I think one of the best things that you can teach your kids is the value of money. Obviously, parents are going to disagree about the specifics but the basics – what it is, how you use it, the importance of spending or saving it wisely – are pretty universal.
When it comes to kids saving and earning money, it may also be time to talk kiddie tax. The kiddie tax is the tax imposed on kids at the parents’ tax rate and not at the lower rate of the child when income reaches certain thresholds. The rules can be tricky and depend on a number of factors, including the age of the children, as well as the amount and source of the income.
If kids work for their money, it’s generally considered earned income; tips for servers are also considered earned income. The general rule for kids (and dependents) is that if income is earned and that amount is less than the filing threshold (it’s $6,100 for 2014), there’s no need for that child to file a federal income tax return; a quick caution, though, that if a taxpayer is subject to self-employment tax, the threshold is generally $400 of net earnings (more on filing requirements in a future post).
The rules are different when income is unearned. Unearned income is generally investment income, like income from dividends and interest. For 2014, children under the age of 18, or under the age of 24 while a full time student, the first $1,000 is considered tax-free and the next $1,000 is taxed at the child’s rate. Unearned income over $2,000 is taxed at the child’s parents’ tax rate. Income which is taxed at the child’s parents’ tax rate does not necessarily mean that the income has to be included on the parents’ tax return; the child can opt to file a separate return (and in fact, that can sometimes be preferable for all kinds of reasons, including the AMT).
As of last year (2013), a child may also be subject to the new Net Investment Income Tax (NIIT). NIIT is the much maligned 3.8% surtax for high income taxpayers. When it comes to kids, the NIIT applies to the lesser of net investment income or the excess of the child’s modified adjusted gross income (MAGI) over the threshold amount (more on the NIIT here).
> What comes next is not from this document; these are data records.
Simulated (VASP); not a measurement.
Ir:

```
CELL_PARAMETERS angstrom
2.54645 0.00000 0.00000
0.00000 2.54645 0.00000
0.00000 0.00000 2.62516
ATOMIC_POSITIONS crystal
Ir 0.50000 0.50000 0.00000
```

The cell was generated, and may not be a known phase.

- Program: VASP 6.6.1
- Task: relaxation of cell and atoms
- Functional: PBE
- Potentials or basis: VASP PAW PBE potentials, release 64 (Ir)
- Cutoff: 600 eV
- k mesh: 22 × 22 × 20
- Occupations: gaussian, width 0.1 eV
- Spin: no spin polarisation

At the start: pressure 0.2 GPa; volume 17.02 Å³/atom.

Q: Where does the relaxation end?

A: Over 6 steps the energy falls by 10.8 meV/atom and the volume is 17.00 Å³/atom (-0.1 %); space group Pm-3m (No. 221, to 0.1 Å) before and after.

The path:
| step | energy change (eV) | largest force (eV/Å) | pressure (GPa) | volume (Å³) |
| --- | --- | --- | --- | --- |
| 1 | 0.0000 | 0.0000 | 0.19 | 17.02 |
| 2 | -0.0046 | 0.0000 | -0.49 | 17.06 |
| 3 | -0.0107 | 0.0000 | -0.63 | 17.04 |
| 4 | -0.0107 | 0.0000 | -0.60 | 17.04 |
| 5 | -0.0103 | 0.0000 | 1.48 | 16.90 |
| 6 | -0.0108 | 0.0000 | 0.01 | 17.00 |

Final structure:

That, of course, assumes that everything is easy. Sometimes, arrangements aren’t so clear cut. If the child’s parents are divorced, generally, the kiddie tax is reported on the custodial parent’s tax return. In the event that the child’s parents are unmarried – and have never been married to each other – or if the child’s parents are married but filing separate, the kiddie tax is calculated using the parent’s return with the highest taxable income.
Keep in mind that these rules apply to children who are dependents. Those who are not dependents because of their age or filing status (such as children who are married), level of support or those who are emancipated have a different set of rules.